Teaching Strategy Summary for Chapter 2
Use lots of visual aids. Either engage students in hands-on interaction with minerals or prepare
demonstrations of the various qualities associated with minerals.
giving them a relationship to Earth science will keep these concepts fresh and give students a
different perspective.
• When explaining the difference between a mineral and a rock, have a large hand sample of
something that is clearly a mineral, e.g. feldspar, and a hand sample of a rock that clearly is
an aggregate of minerals, e.g. granite. This helps illustrate how minerals can be constituents
of rocks or rocks in and of themselves.
• You can simultaneously introduce the concepts of mineral cleavage and internal bonding by
bringing to class a large hand sample of a readily and obviously cleaved mineral such as
halite, calcite, or feldspar. Also bring a rock hammer and safety goggles. Show how when hit
with a hammer, the mineral cleaves along consistent planes. Use this to explain how it
reflects patterns of weak atomic bonding within the mineral.

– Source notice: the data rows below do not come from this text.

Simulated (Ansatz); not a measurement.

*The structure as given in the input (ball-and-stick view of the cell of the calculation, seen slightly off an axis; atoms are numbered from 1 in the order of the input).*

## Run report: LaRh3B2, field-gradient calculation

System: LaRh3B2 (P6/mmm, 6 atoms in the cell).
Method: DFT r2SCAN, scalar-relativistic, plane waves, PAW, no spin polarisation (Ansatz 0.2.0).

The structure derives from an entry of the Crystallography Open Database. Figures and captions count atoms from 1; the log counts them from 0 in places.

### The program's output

• Students often confuse the crystal form of quartz for cleavage, when quartz only exhibits
fracture. If you have a quartz sample to spare, you might hit it with a rock hammer to
demonstrate fracture and reinforce the fact that crystal form and cleavage are two very
different things, but both are a reflection of internal atomic structure.
• If you do not have the capacity to demonstrate fracture or cleavage in your classroom,
consider using short YouTube video clips where these properties are demonstrated by others.
• If your course has a laboratory component, leave the heavy duty teaching and memorization
of mineral names to the lab. In the laboratory, students will have several hours with hands-on
access to the samples and be able to observe the minerals’ properties for themselves while
associating them with names.
• Whether or not your course has a laboratory component, consider bringing examples of
minerals to class. When illustrating different properties, select classic examples of minerals
that show these properties. For example:
o Metallic luster – galena
o Streak – chalk or hematite
o Hardness – scratch glass with quartz and scratch talc with a fingernail. Challenge a
student to try to scratch glass with talc or some other soft mineral.
o Crystal form – halite or quartz
• When discussing the 8 most abundant elements in Earth’s crust, it can be useful to show this
list in conjunction with a Periodic Table so that students can see how very few elements are
responsible for what we know of as Earth.
• Some students are already familiar with some gemstones. Framing minerals in the context of
gems that they may know can be useful for some.
• Before you talk about natural resources, have students in groups or individually look around
them and try to determine what things in the room or building might have been extracted
from the Earth. Quartz clocks and watches, silicon in computers, and metals used to construct
various items are a few of the things they may come up with.
Teaching Strategy Summary for Chapter 2
Use lots of visual aids. Either engage students in hands-on interaction with minerals or prepare
demonstrations of the various qualities associated with minerals.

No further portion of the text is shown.